SEMINOLE COUNTY, Fla. – For about 30 minutes in pouring rain, people held their umbrellas and their spot in a line wrapped around the Seminole County Library in Casselberry for the first day of early voting.
“It didn’t matter, I was going to wait 5 hours, 2 hours, it didn’t matter,” said voter Jody Taylor, who waited about 20 minutes in line. “You have to vote, there is too much riding on it.”
Chris Anderson, the Supervisor of Elections in Seminole County, said the county has a historically has high voter turnout, with 78.5% of registered voters casting ballots in 2016. Based on record number mail-in ballots requested and day one of early voting lines today, he believes 2020′s turnout will be larger.
“This is a significant increase,” Anderson said. “We expect no less this time around. Everyone is tuned in, everyone is paying attention.”
In fact, he says he’s been taking calls nationally because so many people are paying attention to how Seminole County votes.
“People are curious on how Seminole County will play on the national election,” Anderson said.
According to News 6 political expert Jim Clark, Seminole County could play the biggest role.
“If the democrats take Seminole, they can take the White House,” Clark said. “I believe that Seminole for the whole nation is the bellwether county.”
Clark said historically Seminole County goes red and has done so since 1948, however that seems to be changing.
“Seminole has been trending more towards Democrats in the last 20 years,” he said.

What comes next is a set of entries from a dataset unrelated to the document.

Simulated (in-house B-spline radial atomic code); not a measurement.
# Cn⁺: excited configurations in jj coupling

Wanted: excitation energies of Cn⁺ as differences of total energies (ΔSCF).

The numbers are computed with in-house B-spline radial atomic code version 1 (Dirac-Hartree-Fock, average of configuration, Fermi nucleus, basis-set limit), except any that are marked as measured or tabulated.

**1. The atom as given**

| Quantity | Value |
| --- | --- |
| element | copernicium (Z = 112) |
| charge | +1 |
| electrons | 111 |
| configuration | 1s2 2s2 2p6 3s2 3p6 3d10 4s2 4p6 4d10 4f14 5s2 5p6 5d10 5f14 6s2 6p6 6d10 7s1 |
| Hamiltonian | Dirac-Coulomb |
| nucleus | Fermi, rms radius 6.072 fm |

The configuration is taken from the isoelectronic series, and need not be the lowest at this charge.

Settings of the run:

Clark believes Seminole County and Pinellas County are the two swing counties in an already swing state, both along the important I-4 Corridor.
“If they carry Florida they get 29 electoral votes, and there is no scenario in which President Trump wins this election without Florida,” Clark said. “I think either candidate would come over and wash your car for you if you are a Seminole County voter.”